SC22 BOF

SC22 BOF:The Checkpoint/Restart Interface Standard: Version 1.0

We will host a BOF session in SC22 to introduce the Checkpoint/Restart standard 1.0. The BOF session is a in-person event only, no remote participations are allowed per request from SC22. We will make the presentation slides available in this page after the BOF.


Time: Tuesday, November 15, 2022, 12:15pm - 1:15pm CST


Location: C141-143-149 at Kay Bailey Hutchison Convention Center Dallas, Texas, USA


Event Type: In-person only


Schedule:


Presentations (slides)


Time: 12:15pm -12:19pm CST

Title: Introduction to the CRI standard 1.0

Presenter: Zhengji Zhao, Lawrence Berkeley National Laboratory

Description: This talk will provide an introduction to the CRI standard version1.0, including the motivation , goals, and background behind developing the Checkpoint/Restart standard, CRI-1.0 standard design, as well as the roadmap for the CRI standard.

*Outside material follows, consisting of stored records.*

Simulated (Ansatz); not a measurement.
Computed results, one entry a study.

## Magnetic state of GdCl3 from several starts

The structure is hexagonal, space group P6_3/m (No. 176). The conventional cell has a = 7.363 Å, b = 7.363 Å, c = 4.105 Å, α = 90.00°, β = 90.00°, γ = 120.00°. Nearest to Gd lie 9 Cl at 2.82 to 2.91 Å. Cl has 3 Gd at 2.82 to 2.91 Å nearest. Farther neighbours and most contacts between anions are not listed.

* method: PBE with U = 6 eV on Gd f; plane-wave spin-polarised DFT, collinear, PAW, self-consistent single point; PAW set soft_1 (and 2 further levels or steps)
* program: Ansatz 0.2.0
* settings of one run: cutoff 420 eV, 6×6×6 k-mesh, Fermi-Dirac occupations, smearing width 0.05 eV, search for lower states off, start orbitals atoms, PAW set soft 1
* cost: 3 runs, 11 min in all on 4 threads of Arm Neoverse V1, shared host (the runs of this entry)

Time: 12:19pm - 12:26pm CST

Title: APIs for Application-Level Checkpointing & I/O strategy management

Presenter: Bogdan Nicolae, Argonne National Laboratory

Description: This talk will cover the APIs proposed for application-level checkpointing and the APIs designed to address I/O overhead challenges that are common to all checkpointing.


Time: 12:26pm - 12:31pm CST

Title: APIs and Commands for Transparent Checkpointing

Presenter: Kapil Arya, Azure Systems Research

Description: This talk will cover the APIs and commands defined for transparent checkpointing that are intended for application end users to use externally.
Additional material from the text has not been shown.